The student activists have publicly pressured Cooper – the state’s leading Democratic officeholder, and a likely candidate for governor in 2016 – to take their side. Earlier this month, they staged marches in the Triangle that concluded with a mock funeral outside his office in Raleigh.
The group reacted angrily Thursday.
“Attorney General Roy Cooper has thrown immigrant students under the bus,” the group said in a statement released to the news media. “Democrat Roy Cooper follows a line of Democratic politicians putting politics over policy when it comes to immigrant students.” The reference was to then-Lt. Gov. Walter Dalton voting against allowing students without legal status to enroll in community colleges, and to Sen. Kay Hagan opposing the federal DREAM Act conditional residency bill.
The letter, signed by two attorneys in Cooper’s office on Wednesday, is not a formal opinion and is not binding on the educational systems. It was written in response to a request from state Rep. Marcus Brandon, a Democrat from High Point who is running for Congress in the 12th District, in December seeking guidance.
It was Brandon’s proposed legislation, House Bill 904, that went nowhere last year. On Thursday, Brandon said he hoped people would encourage their legislators to back the bill.
“I’m disappointed in the fact that we have a policy in the state of North Carolina that says we will give students enough education to be low-skilled workers, but anything beyond that is illegal,” he said. “I think that’s hypocritical and an injustice.”
N.C. LISTEN, which advocates for more controls on immigration, praised the attorney general’s position as a good start.
“We’re going to continue to work to deny access to them even as out-of-state students,” said Ron Woodard, the director. “Every illegal alien that gets into our universities will displace an American citizen who is also qualified.”
The DACA program – begun by President Barack Obama in 2012 – awards temporary resident status to immigrants’ children who find themselves without legal status. That can occur if their parents came into the country illegally, or if they overstayed their visa status or otherwise violated visa conditions. If accepted, the children receive two-year deferments from deportation and must meet certain requirements, including being in school or having graduated from high school.

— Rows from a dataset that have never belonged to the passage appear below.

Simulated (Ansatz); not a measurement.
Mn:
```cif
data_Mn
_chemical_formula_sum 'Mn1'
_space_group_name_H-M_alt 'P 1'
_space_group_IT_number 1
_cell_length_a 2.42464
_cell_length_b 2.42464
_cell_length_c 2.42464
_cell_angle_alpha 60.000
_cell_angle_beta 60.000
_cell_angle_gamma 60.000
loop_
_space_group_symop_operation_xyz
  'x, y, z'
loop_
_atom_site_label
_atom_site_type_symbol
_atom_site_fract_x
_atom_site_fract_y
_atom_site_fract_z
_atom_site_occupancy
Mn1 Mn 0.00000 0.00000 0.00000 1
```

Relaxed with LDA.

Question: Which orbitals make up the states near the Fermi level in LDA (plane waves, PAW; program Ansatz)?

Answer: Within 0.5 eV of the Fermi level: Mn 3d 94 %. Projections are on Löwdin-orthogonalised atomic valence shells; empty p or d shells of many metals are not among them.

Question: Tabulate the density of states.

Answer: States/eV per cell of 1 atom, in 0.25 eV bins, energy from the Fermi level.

UNC-CH tuition and fees for out-of-state students is currently almost $30,000 a year, contrasted with about $8,000 for North Carolina residents.
Federal law prohibits a student without legal status from receiving in-state tuition, except for those whose deportation has been delayed under DACA in states that allow that benefit, the attorneys wrote. North Carolina law requires a student to be a legal resident for at least a year before gaining eligibility for in-state tuition.
Last year, the attorney general issued an opinion that allowed DACA students to receive driver’s licenses for at least the two-year deferred-prosecution period. But that is a different legal issue, the attorneys wrote.
In that matter, DACA students were deemed to be “lawfully present” in the country during their deferral, which made them eligible to drive. But that does not make them legal residents for the purposes of determining tuition, the attorneys say.